Chekhov with his comedy The Seagull turned notion of theatre of his time upside down. After more than a century Finnish theatre director Kristian Smeds with a great respect to the text however rips up the play and discovers there a new potential.

“Run, new forms are coming!” says Juhan Ulfsak’s Treplev to his mother Arkadina played by his real father Lembit Ulfsak. A cult figure in Soviet films, Lembit Ulfsak is now one of the mainstays of the Estonian Drama Theatre. Aleksander Eelmaa, playing the part of Trigorin, also had a long run at the Drama Theatre, but his son Taavi Eelmaa appears in The Seagull as Semjon Medvedenko, the teacher. Helgi Sallo, alias Sorina, is one of Estonia’s brightest operetta stars, and daughter Liina a core member of Von Krahl, even though she does not appear in The Seagull.

Kristian Smeds: “I’d long been debating various ways of approaching Chekhov’s The Seagull, for though it is to a great extent about art and artists, it also addresses generational conflict. The Von Krahl players family backgrounds gave the play an interesting dimension, introducing a new plane to Chekhov’s complex text. With this cast there is a nice interplay of fact and fiction.” The real „new and old school” theatre battle takes place on stage. And tomatoes flying onto the stage during one of the final scenes are also real…

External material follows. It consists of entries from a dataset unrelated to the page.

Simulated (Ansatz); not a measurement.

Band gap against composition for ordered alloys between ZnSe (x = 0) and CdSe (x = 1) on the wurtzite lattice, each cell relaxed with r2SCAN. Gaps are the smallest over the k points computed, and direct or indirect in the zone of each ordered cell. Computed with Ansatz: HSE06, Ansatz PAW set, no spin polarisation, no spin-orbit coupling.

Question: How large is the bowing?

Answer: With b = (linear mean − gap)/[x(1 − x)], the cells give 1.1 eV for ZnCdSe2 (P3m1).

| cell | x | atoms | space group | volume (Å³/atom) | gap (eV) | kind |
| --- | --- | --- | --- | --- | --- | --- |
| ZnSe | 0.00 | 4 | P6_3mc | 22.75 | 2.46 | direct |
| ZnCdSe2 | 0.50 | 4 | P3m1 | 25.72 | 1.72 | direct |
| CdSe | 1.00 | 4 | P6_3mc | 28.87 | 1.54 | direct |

Alongside the acknowledgment that a life not shared is meaningless, one of the major themes of this cruel, but intensely entertaining production is the clash of generations in life, as in art. The Seagull is about the art itself as well. As Smeds has said: “It is important to be able to question the whole point of theatre and theatre-making. What do you do and why. Do the contents you create have any value? If the answer is yes, then what and for whom?”